A&W assault victim's pain still lingers
January 16, 2009 · Updated 11:22 AM
Though married now and living in North Carolina, one of two women a former Buck’s A&W manager was convicted of abusing says she has painful flashbacks every day of what happened to her at the Port Orchard restaurant.
“Port Orchard used to be my home, and now I feel physically ill going back there,” said Amanda Burton, who was a teen-aged Amanda Sandberg when James D. Border was arrested and later convicted of molesting her and another female co-worker.
“I left Port Orchard because I could not handle driving past A&W,” she said. “It was the best decision I could have made at that time.”
In 2004, Burton and Jennifer Johnson filed a lawsuit accusing Border, restaurant owner Rick Gehring and the business of sexual discrimination.
After Border settled out of court, a jury in July 2007 found Gehring and his wife did not “abet” Border, but that Buck’s A&W as a business did “subject both Burton and fellow plaintiff Jennifer Johnson to sexual discrimination.”
Until the settlement was reached, Burton was asked not to speak about the case. Now that the formal settlement was agreed to on Dec. 24, Burton can share her story.
When she began working at A&W in 2002, she was only 15 and excited about having her first job. At the time, Border was a manager, and while at first she “was terrified of him because he was so big ... and could fire me if he wanted,” Burton said soon the 6-4, 225-pound Border felt like an older brother to her.

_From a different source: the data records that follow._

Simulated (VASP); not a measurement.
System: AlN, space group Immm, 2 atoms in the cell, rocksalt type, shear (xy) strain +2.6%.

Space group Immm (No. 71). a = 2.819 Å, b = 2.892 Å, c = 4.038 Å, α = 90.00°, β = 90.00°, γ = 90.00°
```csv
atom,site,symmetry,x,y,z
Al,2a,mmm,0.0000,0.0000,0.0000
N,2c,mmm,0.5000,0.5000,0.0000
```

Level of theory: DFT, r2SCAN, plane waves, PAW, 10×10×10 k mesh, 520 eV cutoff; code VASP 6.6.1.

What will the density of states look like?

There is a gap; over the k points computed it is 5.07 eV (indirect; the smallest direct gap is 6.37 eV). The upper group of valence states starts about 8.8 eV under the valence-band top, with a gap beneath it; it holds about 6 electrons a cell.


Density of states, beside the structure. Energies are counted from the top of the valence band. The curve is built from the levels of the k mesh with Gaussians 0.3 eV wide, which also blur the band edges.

“Until he started trying to massage my back every time I sat down for a break and commenting on my chest size,” she recalled. “In retrospect, I should have quit, but at the time I felt like I needed the job too much. I was using my paychecks to pay for my transportation to and from Olympic College, where I was a full-time Running Start student.”
Burton said other managers at the restaurant made inappropriate comments to her, as well, and after seeing two co-workers harassed, she said she “wrote a formal complaint to Gehring, but nothing was ever done.”
Gehring’s attorney, Kim Zak, said that any statements from Burton alleging that she had filed any complaints to Gehring prior to Border assaulting her were “absolutely false” and directly contradicted her testimony during the trial.
On the night of the incident, Burton said she stayed late at the restaurant with Border to clean the broiler.
When she was done with her work and getting ready to go home, she said Border came downstairs and forced himself on her.
Burton said she did not report the assault to Gehring because, after “he basically ignored my (earlier) complaint and the harassment continued, I felt like I couldn’t go to him or any other manager.”
After the assault, Burton said she began a downward spiral that caused her grades to drop so drastically that she received a letter of warning from Olympic College.
In January 2003, she attempted suicide.
When her father found her after that attempt, he contacted the Port Orchard Police Department. After an investigation, officers arrested Border — who by then was working at the Puget Sound Naval Shipyard — on Feb. 12, 2003.
Border was convicted of third-degree sexual misconduct with a minor and sentenced to 20 months in prison. After serving 12 months, he was released to live in South Kitsap and required to register as a Level 3 sex offender.
In the meantime, Burton graduated from South Kitsap High School in June of 2003 and earned her first associate’s degree from Olympic College that fall.
Despite Border’s arrest, Burton said she still felt justice had not been served, and in 2004 she decided to file the lawsuit.
“My lawsuit was not a McDonald’s coffee lawsuit,” she said. “My lawsuit was because of actual damages. My life was completely destroyed until I got counseling and started re-building it. I will have to live with this my whole life, and I have flashbacks daily.”
Burton has since moved on to earn a bachelor’s degree, serve four years in the U.S. Marine Corps and achieve the rank of sergeant.
She now works for the federal government at Camp Lejuene in North Carolina.
Burton said she was unaware that Buck’s A&W was in danger of closing until she read news stories online, along with many negative comments about her, Johnson and their lawyers.
“It has taken me a long time to get to the point where I am emotionally (healthy), and that week of reading those articles, the community’s comments to those articles and receiving messages from people really set me back,” she said. “I feel like the community turned against me without knowing all of the facts, and that hurt like a knife in the stomach.
“I realize that A&W has done a lot of good and has quite the history in Port Orchard,” she said. “However, I will never be able to forget what happened there to me and other girls. I can’t even look at a can of A&W root beer without feeling sick. In my opinion, the bad has outweighed the good in this particular situation.”